Revision as of 11:39, 15 August 2012

Overview

The term "waveform" is used to describe the shape or "form" of a wave signal. The term "wave" is commonly used to describe a cyclical electromagnetic signal or acoustic signal because of the similarity to "waves" in a body of water.

Basics

At the most basic level, a “sine” waveform represents a single frequency or “pure tone.” Most audio waveforms consist of multiple frequencies with varying phase relationships; which results in a very different shape than a sine wave. Using the technique of Fourier analysis; even complex waveforms can be broken-down into the constituent sine wave components.


For more information on Fourier analysis; click here.

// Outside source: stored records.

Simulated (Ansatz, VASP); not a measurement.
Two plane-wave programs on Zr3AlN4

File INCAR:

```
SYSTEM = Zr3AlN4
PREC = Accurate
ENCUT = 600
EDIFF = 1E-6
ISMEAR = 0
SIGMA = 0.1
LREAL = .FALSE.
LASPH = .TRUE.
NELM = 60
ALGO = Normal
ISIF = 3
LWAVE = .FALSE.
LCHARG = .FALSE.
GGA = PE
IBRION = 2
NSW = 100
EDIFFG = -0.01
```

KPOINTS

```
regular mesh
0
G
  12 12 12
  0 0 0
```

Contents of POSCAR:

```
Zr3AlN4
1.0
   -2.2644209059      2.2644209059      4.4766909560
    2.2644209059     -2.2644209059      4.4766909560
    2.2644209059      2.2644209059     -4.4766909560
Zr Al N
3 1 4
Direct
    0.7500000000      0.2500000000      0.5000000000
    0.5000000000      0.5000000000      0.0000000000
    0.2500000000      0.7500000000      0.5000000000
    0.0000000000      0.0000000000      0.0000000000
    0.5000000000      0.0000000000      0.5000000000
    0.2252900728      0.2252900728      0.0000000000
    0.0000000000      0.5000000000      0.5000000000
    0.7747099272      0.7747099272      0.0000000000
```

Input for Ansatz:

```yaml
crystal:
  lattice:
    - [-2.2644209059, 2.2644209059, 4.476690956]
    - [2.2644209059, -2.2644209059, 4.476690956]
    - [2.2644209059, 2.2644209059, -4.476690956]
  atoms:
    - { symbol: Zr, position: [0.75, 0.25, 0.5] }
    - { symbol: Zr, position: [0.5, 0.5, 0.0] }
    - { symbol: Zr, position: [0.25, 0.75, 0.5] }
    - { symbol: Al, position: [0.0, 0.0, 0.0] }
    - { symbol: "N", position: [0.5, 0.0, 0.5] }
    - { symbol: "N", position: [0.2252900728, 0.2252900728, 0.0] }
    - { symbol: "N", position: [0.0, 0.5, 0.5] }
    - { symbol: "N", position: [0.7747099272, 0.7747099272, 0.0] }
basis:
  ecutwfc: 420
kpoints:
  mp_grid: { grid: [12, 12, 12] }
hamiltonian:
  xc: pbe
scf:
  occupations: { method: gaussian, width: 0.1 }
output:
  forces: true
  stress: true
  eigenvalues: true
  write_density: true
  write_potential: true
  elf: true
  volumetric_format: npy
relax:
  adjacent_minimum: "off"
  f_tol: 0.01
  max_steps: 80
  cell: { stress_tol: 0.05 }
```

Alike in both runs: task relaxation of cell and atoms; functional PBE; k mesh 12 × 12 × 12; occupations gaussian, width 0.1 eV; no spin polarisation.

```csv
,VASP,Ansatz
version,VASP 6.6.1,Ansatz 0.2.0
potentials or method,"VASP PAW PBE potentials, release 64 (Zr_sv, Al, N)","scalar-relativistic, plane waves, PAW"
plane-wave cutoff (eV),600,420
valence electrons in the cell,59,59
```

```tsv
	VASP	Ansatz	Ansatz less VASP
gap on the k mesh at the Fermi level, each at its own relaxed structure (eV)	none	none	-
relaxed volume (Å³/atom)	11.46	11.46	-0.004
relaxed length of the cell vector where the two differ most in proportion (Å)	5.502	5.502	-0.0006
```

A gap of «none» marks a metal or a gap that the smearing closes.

Because the constituent sine waves of a complex waveform add or subtract from each other due their phase relationship; the shape of the waveform can vary over time; even if the amplitude and frequency of the constituent sine waves do not. In a similar manner, even if the waveform consists purely of harmonic frequencies; the phase relationship of each harmonic frequency component will affect the shape of the resulting complex waveform. This is part of the reason why using square waves with a near zero rise-time or extremely short impulses in testing audio circuitry is usually not relevant to circuit performance with audio signals. The only way a "square edge" waveform can exist is if every harmonic frequency remains perfectly "in-phase" with each other. Although it is possible to generate square or square-edge pulse waveforms using a synthesizer or test equipment; real-world music (and most other audio) never contains square edge waveforms because limiting the signal's frequency response will result in a finite rise-time. Virtually all audio is frequency-band limited for a number of reasons; including real limitations in audio performance caused when higher-than-audio frequencies are allowed to pass though audio amplifiers or digital audio converters.